You probably know that new cars lose thousands of dollars in value as you drive them off the lot. That’s why we often recommend buying used cars, so somebody else takes the initial depreciation hit.
It turns out the first few miles aren’t the only time the odometer affects a car’s value. Edmunds.com highlighted three other turning points in a car’s life that affect its price. They’re worth knowing whether you’re buying or selling, and pretty easy to remember – every 35,000 or so miles.
A car’s factory warranty usually expires after three years or 36,000 miles, Edmunds says. This is also when cars usually need major servicing on parts that wear out like brakes and tires.
Clever sellers may look to get rid of the car a few thousand miles before this threshold, and wary buyers should check that the maintenance has been done or that those upcoming costs are factored into the price.

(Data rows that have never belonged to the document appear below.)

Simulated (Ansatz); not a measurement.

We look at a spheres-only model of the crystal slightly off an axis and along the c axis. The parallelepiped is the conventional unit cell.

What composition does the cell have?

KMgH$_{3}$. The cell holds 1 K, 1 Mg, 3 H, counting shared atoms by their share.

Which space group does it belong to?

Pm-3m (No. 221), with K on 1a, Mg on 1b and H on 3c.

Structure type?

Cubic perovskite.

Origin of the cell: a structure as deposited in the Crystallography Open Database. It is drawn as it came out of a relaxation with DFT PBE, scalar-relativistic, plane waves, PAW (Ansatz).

The next milestone is between 60,000 and 70,000 miles, when another major service visit — often more expensive than the first — is needed. “This is particularly true of cars that have timing belts, which coordinate the turning of the pistons and the camshaft,” Edmunds says.
After that, 100,000 is the next number to dread. While cars these days are built to last well past that mark, Edmunds says, the conventional wisdom remains that cars with more than 100,000 miles are bad news. It’s also a cutoff used by at least one used car search site, which can make it more difficult for buyers to find such a car, let alone make an offer on it.